Batiste v. State

Decision Date24 September 2020
Docket NumberNO. 2019-CA-00283-SCT,2019-CA-00283-SCT
PartiesBOBBY BATISTE a/k/a BOBBY L. BATISTE a/k/a BOBBY L. BATISTE, JR. a/k/a BOBBY LIONEL BATISTE, JR. a/k/a BOBBY LIONEL BATISTE v. STATE OF MISSISSIPPI
CourtMississippi Supreme Court

DATE OF JUDGMENT: 12/18/2018

TRIAL JUDGE: HON. JAMES T. KITCHENS, JR.

COURT FROM WHICH APPEALED: OKTIBBEHA COUNTY CIRCUIT COURT

ATTORNEYS FOR APPELLANT: OFFICE OF CAPITAL POST-CONVICTION COUNSEL BY: BENJAMIN H. McGEE, III TREASURE R. TYSON SCOTT A. JOHNSON

ATTORNEYS FOR APPELLEE: OFFICE OF THE ATTORNEY GENERAL BY: LADONNA C. HOLLAND BRAD A. SMITH ASHLEY L. SULSER

NATURE OF THE CASE: CIVIL - DEATH PENALTY - POST CONVICTION

DISPOSITION: REMANDED - 09/24/2020

MOTION FOR REHEARING FILED:

MANDATE ISSUED:

EN BANC.

CHAMBERLIN, JUSTICE FOR THE COURT:

¶1. Bobby Batiste was convicted of capital murder in Oktibbeha County and was sentenced to death. His conviction and sentence were affirmed by this Court. Batiste v. State, 121 So. 3d 808 (Miss. 2013). This Court later granted him the right to file the petition for post-conviction relief (PCR), the subject of this opinion. Batiste v. State, 184 So. 3d 290 (Miss. 2016).1 This Court granted Batiste the right to file a PCR action because the Court determined that Batiste was entitled to a hearing regarding alleged communications between bailiffs and/or others and members of the jury. Id.

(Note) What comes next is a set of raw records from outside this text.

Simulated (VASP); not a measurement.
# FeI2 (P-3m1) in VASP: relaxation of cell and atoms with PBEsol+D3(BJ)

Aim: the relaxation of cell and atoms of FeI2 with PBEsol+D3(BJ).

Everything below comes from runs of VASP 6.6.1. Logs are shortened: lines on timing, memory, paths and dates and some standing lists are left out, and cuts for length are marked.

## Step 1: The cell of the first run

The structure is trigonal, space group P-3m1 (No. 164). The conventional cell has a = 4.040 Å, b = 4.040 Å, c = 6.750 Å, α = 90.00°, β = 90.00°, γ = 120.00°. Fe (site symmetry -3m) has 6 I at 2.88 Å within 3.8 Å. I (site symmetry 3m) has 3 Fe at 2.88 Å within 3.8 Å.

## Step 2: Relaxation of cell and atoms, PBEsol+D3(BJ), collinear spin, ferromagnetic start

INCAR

¶2. Batiste then filed a PCR action in circuit court, and hearings were held. During the hearings, a motion was made requesting that the trial judge recuse. This motion was denied, and, ultimately, the PCR was denied. Batiste appealed both the denial of the request to recuse as well as the denial of the PCR on its merits. Because we find that evidentiary questions remain relating to the recusal issue, we do not yet address the merits of the PCR.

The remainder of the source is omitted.